Make things happen in R
If everything works well, you can log into your R session by going to the Public IPv4 DNS link in your instance summary (You can get this by going back to the AWS console, finding a list of your EC2 instances, and clicking on your running instance). It looks similar to this: http://ec2---**-.eu-west-2.compute.amazonaws.com (again with numbers instead of *).
Your login is “rstudio” and the password is your Instance ID, looking like this i-23g0d124q24698123
(yes, I made this up). Change your password right away — there is guidance in the document that you see in front of you. It’s worth it for security reasons.
Now that we are in R, we will create a new folder called plumber-apis
and in it two new scripts my-plumber.R
and run-my-plumber.R
.
In my-plumber.R
, add the following. It does not matter at this stage what the functions are. You can add all your functions later. Let’s make it work first:
# plumber.R
#* Echo back the input
#* @param msg The message to echo
#* @get /echo
function(msg=""){
list(msg = paste0("The message is: '", msg, "'"))
}
#* Plot a histogram
#* @png
#* @get /plot
function(){
rand <- rnorm(100)
hist(rand)
}
#* Return the sum of two numbers
#* @param a The first number to add
#* @param b The second number to add
#* @post /sum
function(a, b){
as.numeric(a) + as.numeric(b)
}
In run-my-plumber.R
, we add the following:
library(plumber)
root <- pr(paste0(getwd(), "/my-plumber.R"))

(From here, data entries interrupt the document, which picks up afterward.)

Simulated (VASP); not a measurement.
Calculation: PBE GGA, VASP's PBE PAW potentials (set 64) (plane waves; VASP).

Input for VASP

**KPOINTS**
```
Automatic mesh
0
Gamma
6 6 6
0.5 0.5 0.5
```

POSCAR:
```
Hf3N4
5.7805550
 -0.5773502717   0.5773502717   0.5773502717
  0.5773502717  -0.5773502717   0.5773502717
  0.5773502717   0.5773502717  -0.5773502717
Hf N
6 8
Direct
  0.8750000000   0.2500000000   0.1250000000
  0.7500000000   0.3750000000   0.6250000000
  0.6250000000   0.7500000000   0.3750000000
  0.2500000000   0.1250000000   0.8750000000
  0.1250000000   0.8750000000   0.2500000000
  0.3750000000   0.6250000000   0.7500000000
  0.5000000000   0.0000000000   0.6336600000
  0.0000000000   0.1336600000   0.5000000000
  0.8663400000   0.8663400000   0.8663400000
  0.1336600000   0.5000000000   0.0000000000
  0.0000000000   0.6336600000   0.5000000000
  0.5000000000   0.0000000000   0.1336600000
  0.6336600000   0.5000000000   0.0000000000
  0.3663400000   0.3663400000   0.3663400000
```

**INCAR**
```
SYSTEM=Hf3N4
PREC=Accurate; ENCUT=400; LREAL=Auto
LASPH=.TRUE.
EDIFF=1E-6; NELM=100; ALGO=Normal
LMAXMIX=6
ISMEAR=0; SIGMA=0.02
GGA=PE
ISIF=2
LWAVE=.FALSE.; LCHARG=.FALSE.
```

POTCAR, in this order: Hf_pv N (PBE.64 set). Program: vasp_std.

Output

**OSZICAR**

pr_run(root, host = "0.0.0.0", port = 8000)
All good? Awesome! Now I need you to search for Terminal in RStudio. It’s at the bottom, a tab right next to the Console. In the terminal, I need you to cd plumber-apis
to get into the folder where you have your scripts (again, check if you’re there with ls
) and run R CMD BATCH run-my-plumber.R
.
Okay, now things are happening! Open the plumber-apis
folder in the Files viewer on the right. You should see a new file called run-my-plumber.Rout
. When you open it, you will see what just happened. If you scroll down and your file ends with
> pr_run(root, host = "0.0.0.0", port = 8000)
Running plumber API at http://0.0.0.0:8000
Running swagger Docs at http://127.0.0.1:8000/__docs__/
you are awesome and you just ran your first API on the AWS EC2 server. Are you curious what it can do? Take the Public IPv4 DNS link (the one looking like http://ec2---**-.eu-west-2.compute.amazonaws.com) and add :8000/sum?b=1&a=3
right at the end. The final link should look like this: http://ec2-*-*-***-*.eu-west-2.compute.amazonaws.com:8000/sum?b=1&a=3
. Run it in your browser of choice. See the “4”? Congrats, that’s calculated by your awesome API! 😊 🔥